It was customary between (600 CE and 1300 CE) for a tribute to be paid to the Emperors of the imperial dynasty in the form of white tea. In its earliest avatar, it was plucked in the height of spring, washed in the clearest waters of the river, air dried and then pounded - the making of tea was an event in itself. So rare and fine was the taste that only the richest could afford it.
However, white tea as we understand it grew in the Fujian region of China in the 17th century. Since they were minimally processed, there was no way it could be made available outside of the region, for it would simply spoil. With the advent of industrialisation however, the world began to realise just why white tea is what it is.

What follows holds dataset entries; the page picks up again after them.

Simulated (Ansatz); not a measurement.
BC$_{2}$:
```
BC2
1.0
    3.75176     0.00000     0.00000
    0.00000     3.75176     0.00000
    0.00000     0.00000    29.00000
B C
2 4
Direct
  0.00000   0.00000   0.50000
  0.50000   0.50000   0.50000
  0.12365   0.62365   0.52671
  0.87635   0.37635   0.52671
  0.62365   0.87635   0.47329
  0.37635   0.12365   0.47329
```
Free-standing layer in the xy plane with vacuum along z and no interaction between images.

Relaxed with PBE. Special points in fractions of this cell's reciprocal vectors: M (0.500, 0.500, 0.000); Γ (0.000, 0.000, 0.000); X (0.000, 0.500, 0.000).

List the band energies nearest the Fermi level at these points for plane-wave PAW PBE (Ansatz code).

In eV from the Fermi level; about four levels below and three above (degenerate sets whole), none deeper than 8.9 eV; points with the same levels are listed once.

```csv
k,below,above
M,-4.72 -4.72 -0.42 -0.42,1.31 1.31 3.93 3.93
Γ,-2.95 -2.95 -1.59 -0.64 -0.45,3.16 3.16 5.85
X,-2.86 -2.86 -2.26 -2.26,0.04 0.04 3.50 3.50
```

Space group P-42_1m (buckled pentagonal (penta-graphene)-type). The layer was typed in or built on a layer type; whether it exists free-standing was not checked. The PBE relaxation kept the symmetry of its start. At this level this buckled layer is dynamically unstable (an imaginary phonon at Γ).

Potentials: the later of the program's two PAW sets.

The freshness of new growth
Harvested before the tea plant's leaves open fully, at a time the buds are covered by little white hairs, the tea is appropriately named for what it represents: subtle notes, freshness and delicacy.
Like all other teas—green, black and oolong—white tea is a product of the Camellia Sinensis plant—an evergreen bush that is found in both India and China. While numerous hybrids have evolved from the tea in different parts of the world, it is ultimately a combination of the variety of tea plant and how the plant's leaves are processed that differentiates the taste of the teas.
Minimal interference; maximum freshness
Handpicked and hand processed, it's the least artificially treated. Unlike others that are exposed to oxygen post harvesting, darkening their colour and deepening their flavour, this tea is spared the artificial heat. Neither is it rolled, crushed, steamed, fired or roasted. Instead, this new growth is simply picked out and left to dry naturally. Sure enough, some oxidation happens naturally, but since nothing has been done to actively bring it on, this tea retains the freshness and delicacy of the gardens.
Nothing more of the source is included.